Monday, March 7, 2011

Machu Picchu & The Amazon

Machu Picchu!  How does one describe the wonder that is Machu Picchu?  I think it’s nearly impossible to capture the full experience through words alone, but I’ll try.  I had always heard of Machu Picchu but didn’t really know what or where it was, and then learned a little more when my cousin went there a few years ago, but I still had no idea what to expect.  And because I had no expectations, it made it even more remarkable! 
We hiked up to Machu Picchu and were met at the top by llamas.  It appeared that they had been planted there to make the visit more authentic, but they were just wandering around their home territory.  We arrived so early in the morning that there was still a thick fog hanging over most of Machu Picchu itself and the surrounding mountains. 
While we waited for the fog to clear we headed towards The Inca Bridge on a very narrow pathway with a steep drop off on one side.  The Inca Bridge itself is closed to the public due, I’m sure, to the safety risk.  The views from here were incredible with the mountainsides and trees partially visible amidst the clouds.  The mountainside across the way looked as though it had been sliced down the middle to show its vertical streaks that ran tan, brown, gray and white.  

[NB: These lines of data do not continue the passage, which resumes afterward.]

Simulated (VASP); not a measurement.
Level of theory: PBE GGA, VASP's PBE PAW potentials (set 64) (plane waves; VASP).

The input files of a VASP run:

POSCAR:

By the time we returned to the entrance gate for our guided tour the fog had lifted and Machu Picchu was visible in all its glory!  The site itself was breathtaking!  And huge!  The village, I guess you would call it, was such a vast expanse that it was difficult to take it all in at once.  Take what you see on the postcards of Machu Picchu, multiply that by about 5, throw in some gorgeous mountains, valleys and rivers below and then you can come close to imagining what Machu Picchu is like!  Every angle provides more amazing views.   2011 marks 100 years since it was discovered by Hiram Bringham.  When he found it it was covered by trees and vegetation so thick that it’s surprising they found it.  It’s held up surprisingly well given that thousands of people tromp all over it day after day.  One day, however, it will be closed to the public and will only be visible from above via plane or helicopter.  It’s sad, but necessary to preserve this wonderful place.  The Incas really had it figured out here, way up high on the top of a mountain complete with three sections – residential, urban and agricultural. 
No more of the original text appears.